Bush, George

Bush, George

▪ president of United States
Introduction
in full  George Herbert Walker Bush 
born June 12, 1924, Milton, Massachusetts, U.S.
 
 politician and businessman who was vice president of the United States (1981–89) and the 41st president of the United States (1989–93). As president, Bush assembled a multinational force to compel the withdrawal of Iraq from Kuwait in the Persian Gulf War. (For a discussion of the history and nature of the presidency, see presidency of the United States of America.)

Early life and career
      Bush was the son of Prescott Sheldon Bush, an investment banker and U.S. senator from Connecticut, and Dorothy Walker Bush, scion of a prominent St. Louis, Missouri, family. (Her father established the amateur golf competition known as the Walker Cup.) The young Bush grew up in Greenwich, Connecticut, and attended private schools there and in Andover, Massachusetts. Upon graduation from Phillips Academy, Andover, he joined the U.S. Naval Reserve. He served from 1942 to 1944 as a torpedo bomber pilot on aircraft carriers in the Pacific during World War II, flying some 58 combat missions; he was shot down by the Japanese in 1944. For his service he won the Distinguished Flying Cross. In January 1945 he married Barbara Pierce (Barbara Bush (Bush, Barbara)).

      Following the family tradition, Bush attended Yale University, graduating in 1948. His membership in the Skull and Bones secret society there later became an issue that his critics used as evidence of elitism. Rejecting a position in his father's firm, he moved with his young family to Texas and became a salesman of oil-field supplies. He cofounded the Bush-Overbey Oil Development Company (1951), the Zapata Petroleum Corporation (1953), and the Zapata Off-Shore Company (1954). In 1959 he became active in the Republican Party in Houston, and after losing a campaign for the U.S. Senate to Democrat Ralph Yarborough in 1964, Bush was elected in 1966 to a safely Republican seat in the U.S. House of Representatives. He gave up the seat in 1970 to run again for the Senate. He was defeated again, this time by Democrat Lloyd Bentsen, Jr. Shortly after his defeat, Bush was appointed by President Richard M. Nixon (Nixon, Richard M.) to serve as U.S. ambassador to the United Nations (UN; 1971–72). In 1973, as the Watergate Scandal was erupting, Bush became chairman of the Republican National Committee. In this post, he stood by President Nixon until August 1974, when he joined a growing chorus of voices calling on the president to resign. Later that year, President Gerald R. Ford (Ford, Gerald R.), who had nominated Nelson Rockefeller (Rockefeller, Nelson Aldrich) as his vice president, named a disappointed Bush chief of the U.S. Liaison Office in Beijing—which was then the senior U.S. representative in China, because relations between the two countries did not permit the exchange of ambassadors. He served in this capacity until he was asked to head the Central Intelligence Agency in 1976. As CIA director, Bush took steps to ensure that the agency's activities did not exceed congressional authorization. When Jimmy Carter (Carter, Jimmy) took office in 1977, Bush resigned and returned to Texas, where in 1979 he announced his candidacy for president.

Vice presidency
 After declaring that his opponent, the more popular and conservative Ronald W. Reagan (Reagan, Ronald W.), would have to practice “voodoo economics” in order to increase federal revenue by lowering taxes, Bush abandoned his campaign for the Republican Party's presidential nomination in May 1980 and threw his support behind Reagan, who then chose Bush as his running mate. The Reagan-Bush ticket defeated the Democratic ticket of Jimmy Carter and Walter Mondale (Mondale, Walter) by a wide margin in the 1980 presidential election. Bush won Reagan's loyalty, and the two were reelected in 1984 for a second term in an even greater landslide than that of 1980.

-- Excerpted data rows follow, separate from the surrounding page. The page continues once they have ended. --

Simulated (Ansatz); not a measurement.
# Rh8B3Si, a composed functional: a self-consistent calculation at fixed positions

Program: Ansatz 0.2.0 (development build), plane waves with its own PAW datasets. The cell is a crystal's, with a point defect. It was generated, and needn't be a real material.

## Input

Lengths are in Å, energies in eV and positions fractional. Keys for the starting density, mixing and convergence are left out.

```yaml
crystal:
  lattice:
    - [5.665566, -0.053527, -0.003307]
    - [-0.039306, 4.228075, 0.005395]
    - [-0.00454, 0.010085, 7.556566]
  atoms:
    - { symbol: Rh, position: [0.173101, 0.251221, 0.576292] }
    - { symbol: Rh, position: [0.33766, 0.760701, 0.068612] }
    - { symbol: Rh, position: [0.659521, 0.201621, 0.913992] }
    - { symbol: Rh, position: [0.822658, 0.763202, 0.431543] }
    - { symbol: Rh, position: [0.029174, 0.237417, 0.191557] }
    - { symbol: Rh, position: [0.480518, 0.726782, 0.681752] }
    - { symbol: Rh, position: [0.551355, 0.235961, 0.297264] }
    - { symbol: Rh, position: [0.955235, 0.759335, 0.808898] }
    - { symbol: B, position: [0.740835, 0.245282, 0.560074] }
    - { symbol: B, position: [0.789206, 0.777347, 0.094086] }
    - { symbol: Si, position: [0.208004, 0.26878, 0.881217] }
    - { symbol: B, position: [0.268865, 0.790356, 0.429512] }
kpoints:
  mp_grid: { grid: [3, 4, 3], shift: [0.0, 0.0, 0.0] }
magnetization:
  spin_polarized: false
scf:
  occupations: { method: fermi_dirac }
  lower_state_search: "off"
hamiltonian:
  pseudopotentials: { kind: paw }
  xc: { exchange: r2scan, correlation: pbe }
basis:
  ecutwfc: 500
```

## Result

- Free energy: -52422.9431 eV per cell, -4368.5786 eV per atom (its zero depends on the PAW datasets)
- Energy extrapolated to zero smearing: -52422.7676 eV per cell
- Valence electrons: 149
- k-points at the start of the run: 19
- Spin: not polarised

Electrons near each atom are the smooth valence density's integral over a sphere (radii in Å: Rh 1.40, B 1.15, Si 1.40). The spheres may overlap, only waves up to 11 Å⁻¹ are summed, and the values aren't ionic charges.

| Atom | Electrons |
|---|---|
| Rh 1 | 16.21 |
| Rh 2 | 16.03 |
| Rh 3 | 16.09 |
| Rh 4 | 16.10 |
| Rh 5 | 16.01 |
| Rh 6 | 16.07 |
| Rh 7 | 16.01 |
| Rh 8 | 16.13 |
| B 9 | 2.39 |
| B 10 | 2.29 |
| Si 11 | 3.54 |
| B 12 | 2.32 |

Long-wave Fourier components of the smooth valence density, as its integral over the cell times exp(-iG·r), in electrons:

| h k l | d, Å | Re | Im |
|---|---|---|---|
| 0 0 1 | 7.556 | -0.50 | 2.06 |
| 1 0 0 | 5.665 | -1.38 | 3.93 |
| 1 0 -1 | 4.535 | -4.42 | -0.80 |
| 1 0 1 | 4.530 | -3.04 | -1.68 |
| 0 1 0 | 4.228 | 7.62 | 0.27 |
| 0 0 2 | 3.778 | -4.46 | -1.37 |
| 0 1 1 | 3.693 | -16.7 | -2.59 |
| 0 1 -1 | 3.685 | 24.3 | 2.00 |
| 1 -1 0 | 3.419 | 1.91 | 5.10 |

      As vice president, Bush traveled more than a million miles as the administration's representative. When asked about his involvement in the Iran-Contra Affair—in which the Reagan administration, in violation of congressional edict, used funds from the illegal sale of arms to Iran to fund Contra rebels fighting the Marxist government of Nicaragua—Bush claimed that he was “out of the loop,” though he did admit knowing about the arms sale to Iran. In 1987 he published an autobiography, Looking Forward (written with Victor Gold).

  An early and leading candidate for the Republican Party's nomination for the presidency in 1988, he secured the nomination and, together with his running mate, Dan Quayle (Quayle, Dan), defeated the Democratic candidate, Michael Dukakis (Dukakis, Michael S.), winning 53 percent of the popular vote to Dukakis's 46 percent. Although Bush had called for “a kinder, and gentler, nation” in his speech accepting the nomination, his campaign was negative, at one point criticizing Dukakis with a phrase—“card-carrying member of the American Civil Liberties Union”—reminiscent of that used by Senator Joe McCarthy (McCarthy, Joseph R.). Bush also won supporters with his pledge to continue the Reagan economic program, repeatedly stating: “Read my lips, no new taxes!” (See primary source document: Inaugural Address (George Bush: Inaugural Address).)

Presidency
 Upon assuming office, Bush made a number of notable senior staff appointments, among them that of General Colin Powell (Powell, Colin) to chairman of the U.S. Joint Chiefs of Staff. His other important policy makers included James Baker as secretary of state and William Bennett as director of the Office of National Drug Control Policy. In the course of his presidency, he also nominated two Supreme Court (Supreme Court of the United States) justices, David H. Souter (Souter, David Hackett) (to replace the retiring William J. Brennan (Brennan, William)) and the more controversial Clarence Thomas (Thomas, Clarence) (to replace Thurgood Marshall (Marshall, Thurgood)).

      From the outset of his presidency, however, Bush demonstrated far more interest in foreign than domestic policy. In December 1989, he ordered a military invasion of Panama in order to topple that country's leader, General Manuel Antonio Noriega (Noriega, Manuel), who—though at one time of service to the U.S. government—had become notorious for his brutality and his involvement in the drug trade. The invasion, which lasted four days, resulted in hundreds of deaths, mostly of Panamanians, and the operation was denounced by both the Organization of American States (American States, Organization of) and the UN General Assembly.

 Bush's presidency coincided with world events of large proportion, including the collapse of communism in eastern Europe and the Soviet Union and the reunification of Germany. In November 1990 Bush met with Soviet leader Mikhail Gorbachev (Gorbachev, Mikhail) in Paris and signed a mutual nonaggression pact, a symbolic conclusion to the Cold War. They signed treaties sharply reducing the number of weapons that the two superpowers had stockpiled over the decades of Cold War hostility.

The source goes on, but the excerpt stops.